Start preparing now to earn points on GSA’s Polaris contract opportunity
The General Services Administration (GSA) recently released a draft request for proposals (RFP) for the Polaris IDIQ procurement, which spans a wide variety of IT services. This up-to-10-year Indefinite Delivery/Indefinite Quantity (IDIQ) contract (five years base, with a five-year option period) is a significant opportunity for a variety of small businesses. GSA plans to issue three pools of awards, including ones specifically for HUBZone and Women-Owned small businesses. This is the unofficial replacement for Alliance Small Business 2, which failed to proceed after a number of sustained protests.
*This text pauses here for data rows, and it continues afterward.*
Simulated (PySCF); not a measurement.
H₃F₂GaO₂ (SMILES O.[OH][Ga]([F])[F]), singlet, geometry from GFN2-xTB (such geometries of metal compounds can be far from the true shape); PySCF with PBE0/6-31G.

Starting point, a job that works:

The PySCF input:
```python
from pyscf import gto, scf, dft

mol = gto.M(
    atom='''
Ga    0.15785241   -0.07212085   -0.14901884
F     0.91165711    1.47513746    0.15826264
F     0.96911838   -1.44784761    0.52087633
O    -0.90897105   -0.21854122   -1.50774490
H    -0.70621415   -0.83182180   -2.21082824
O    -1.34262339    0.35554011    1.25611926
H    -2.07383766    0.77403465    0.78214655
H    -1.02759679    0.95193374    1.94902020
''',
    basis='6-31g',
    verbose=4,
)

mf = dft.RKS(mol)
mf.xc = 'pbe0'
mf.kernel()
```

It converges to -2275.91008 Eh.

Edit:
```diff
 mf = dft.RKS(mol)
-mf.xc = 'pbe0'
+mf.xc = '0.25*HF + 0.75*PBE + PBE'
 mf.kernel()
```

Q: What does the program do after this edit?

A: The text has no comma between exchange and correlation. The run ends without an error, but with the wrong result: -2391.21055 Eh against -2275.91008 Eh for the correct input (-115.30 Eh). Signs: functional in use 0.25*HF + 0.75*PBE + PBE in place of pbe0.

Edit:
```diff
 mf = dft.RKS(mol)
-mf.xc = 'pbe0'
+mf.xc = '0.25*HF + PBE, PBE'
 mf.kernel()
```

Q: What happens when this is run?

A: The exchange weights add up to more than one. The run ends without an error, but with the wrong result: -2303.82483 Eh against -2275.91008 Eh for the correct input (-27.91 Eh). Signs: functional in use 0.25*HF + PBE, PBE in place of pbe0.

The services covered in this intended multiple IDIQ award effort include cloud services, cybersecurity, data management, information and communications technology, IT operations and maintenance, software development, and system design. There is an emphasis on contractors who are experienced using innovative solutions within emerging technologies such as advanced and quantum computing, artificial intelligence (AI), automation technology, distributed ledger technology, edge computing, and immersive technology.
The draft RFP indicates that GSA will take a self-scoring sheet approach to evaluating proposals, and it includes a very high-level draft version of the sheet. It will likely take several months for this RFP to be finalized, so potential offerors have ample time to prepare for areas in which they may be able to earn points.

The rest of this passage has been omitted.